As in all of our work, our coaching approach is underpinned by careful research into best practices. Coaching increases the chances that individuals will be able to understand and implement learning from a leadership programme and to change their behaviour. This in turn supports organisational impact from programmes.

Our approach to coaching incorporates the following aspects:

•⁠  ⁠creating space and time for reflection

•⁠  ⁠offering fresh viewpoints and external perspectives

•⁠  ⁠sharing specific tips, tools and models to expand the resources which participants can draw on in the future

•⁠  ⁠creating a safe and positive environment to take risks

•⁠  ⁠encouraging participants to examine their beliefs and perspectives critically

•⁠  ⁠offering opportunities for spaced practice and repetition, which are also key elements of adult learning.

Individual Coaching

Individual coaching starts with an organisational or individual need. There is an initial meeting to explore whether a particular coach is a good fit for a person. Research suggests that the key factor in successful coaching is the relationship between a coach and coachee. This relationship needs to allow for both trust and challenge. The decision as to whether a coaching relationship is right for a given person lies with that person. We suggest that as a minimum you should speak to 2-3 coaches before you decide who to work with. If we don’t have a coach that feels right for you, we will always happily recommend some other possibilities from our coaching networks.
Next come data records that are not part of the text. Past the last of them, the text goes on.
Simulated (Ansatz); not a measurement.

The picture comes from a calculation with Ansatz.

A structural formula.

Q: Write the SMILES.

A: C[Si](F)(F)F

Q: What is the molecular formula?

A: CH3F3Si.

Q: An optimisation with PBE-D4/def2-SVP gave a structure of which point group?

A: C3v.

We usually have a three-way contracting meeting between a coach, an individual and their organisation to agree what the goals for coaching will be. We then usually agree for around six meetings either face-to-face or in person, sometimes with a midpoint review or with an extension. 


Each meeting lasts one to two hours. The coaching agenda is co-created by all parties involved, but accountability lies with the individual receiving coaching. This means that nobody will do it for you; the coach is there to support your development but change requires you to put things into practice and to experiment.

Team Coaching

The reality of most people’s working lives is that we work in teams. A further reality is that those teams will change, and on any given day you will be working with a variety of different people in different ways. 


Team coaching involves a coach working with two or more people to improve the outcomes and the experience of working together. As with individual coaching, team coaching starts with an organisational or individual need. There may be a sense that the team isn’t working as cohesively as it could, or there might be a sense that there is potential in the team that hasn’t yet been unleashed.


Team coaching can support teams within which there have been rifts or challenges, perhaps as a result of high turnover or of conflict within the team. The aim is to consider the perspectives of all of the individuals within a team, and to find practical ways of improving team functioning and effectiveness.


In team coaching each individual is given the opportunity to express their ideas, concerns and expectations ahead of time. Based on the team’s needs and our assessments, we will suggest a framework to work together in defined groups over an agreed period of time. During sessions, we work together with teams to adapt the agenda for the session for issues that may arise as part of the team coaching process.


We frequently work with communication, different cultural understandings and expectations, perceived conflict within a team, integration of new members or new ideas, and developing cohesive team visions.